Stocks Take a Wild Ride on “Fed Day”

Instead of an interest rate pivot, the Federal Reserve just handed us a stock market divot.

At the conclusion of its two-day meeting Wednesday, the Federal Reserve’s policy-making arm, the Federal Open Market Committee (FOMC), announced that it was hiking interest rates by 75 basis points (bps), to an upper bound range of 3.5%. It was the central bank’s third consecutive hike of 0.75%.

Wall Street had expected a hike of that magnitude, but Fed Chair Jerome Powell and his cohorts made it clear that they won’t blink in the fight against inflation and their stance would remain tough, despite the resultant economic pain.

Accordingly, the major U.S. stock market indices closed lower Wednesday as follows: the Dow Jones Industrial Average -1.70%; the S&P 500 -1.71%; the tech-heavy NASDAQ -1.79%; and the small-cap Russell 2000 -1.42%. Trading was volatile, with stocks sharply swinging between negative and positive territory during Powell’s late afternoon remarks.

As is usually the case, Powell showed an unfortunate propensity for talking down the markets. As the Fed tries to play catch-up with inflation, it seems to have painted itself into a corner. It wants to get tough with inflation, but it doesn’t want to kill the economy and spook the markets. But on Wednesday, investors were indeed spooked.

The FOMC pointed to the front-loading of additional rate hikes, with the median policy maker seeing increases of 125 bps through the end of the year, for a goal of 4.6%. The following chart shows the target rate path since 1974:

The FOMC downgraded its projections for U.S. gross domestic product (GDP) growth, currently predicting paltry GDP growth of 0.2% this year, sharply down from its June estimate of 1.7% for 2022. Next year’s projection is seen rebounding to a still measly 1.2%.

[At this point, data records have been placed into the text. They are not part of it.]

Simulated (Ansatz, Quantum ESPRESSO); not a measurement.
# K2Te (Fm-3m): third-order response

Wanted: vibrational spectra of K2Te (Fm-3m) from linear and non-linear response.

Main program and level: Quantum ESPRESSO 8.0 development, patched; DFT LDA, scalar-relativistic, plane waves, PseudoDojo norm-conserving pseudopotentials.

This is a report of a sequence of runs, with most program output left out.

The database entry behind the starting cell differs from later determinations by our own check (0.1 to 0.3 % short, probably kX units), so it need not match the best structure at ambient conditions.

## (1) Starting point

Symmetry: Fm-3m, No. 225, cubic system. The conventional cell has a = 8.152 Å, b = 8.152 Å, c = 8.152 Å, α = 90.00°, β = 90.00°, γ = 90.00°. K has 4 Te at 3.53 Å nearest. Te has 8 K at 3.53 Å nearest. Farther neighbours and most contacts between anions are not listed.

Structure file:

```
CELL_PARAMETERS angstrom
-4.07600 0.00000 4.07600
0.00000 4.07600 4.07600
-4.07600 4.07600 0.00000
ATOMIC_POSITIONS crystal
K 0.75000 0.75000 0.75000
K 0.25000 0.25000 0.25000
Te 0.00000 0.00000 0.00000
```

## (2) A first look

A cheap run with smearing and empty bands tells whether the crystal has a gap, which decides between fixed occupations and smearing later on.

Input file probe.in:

Also weighing on stocks were mounting fears over the Russia-Ukraine war. Responding to recent setbacks suffered by his military machine on the battlefield, Russian President Vladimir Putin announced Wednesday that he was mobilizing 300,000 reservists for the fight. Putin also threatened the use of nuclear weapons and assured the world that he was not bluffing.

But it was rate-hiking Powell, not saber-rattling Putin, who captivated investors Wednesday. At his press conference following the FOMC’s announcement, Powell said:

“My main message has not changed at all since Jackson Hole…No one knows if this process will lead to a recession or how significant this recession will be. It depends on how quickly price pressures come down…Failure to restore price stability would mean greater pain.”

To be sure, Powell punctuated his hawkish comments with a few positives. He noted that commodity prices probably have peaked, adding: “Monetary policy does work with variable lags. At some point, it will become appropriate to slow the pace of rate hikes to assess how the economy reacts.” But for the most part, Powell did not equivocate and he delivered a firmly hawkish message.

The 10-year minus 2-year U.S. Treasury yield curve remains inverted, as bond investors anticipate that the Fed’s aggressively tight monetary policy will push the U.S. economy into a recession. Powell implicitly said that we’re more likely now to face a recession than a soft landing.

The U.S. jobs market is robust, which in turn is adding upward pressure on wages. Powell can’t cool the economy without causing job losses, and predictably, on Wednesday the Fed’s rate hike got immediate political blowback from lawmakers on Capitol Hill who accused Powell of going too far.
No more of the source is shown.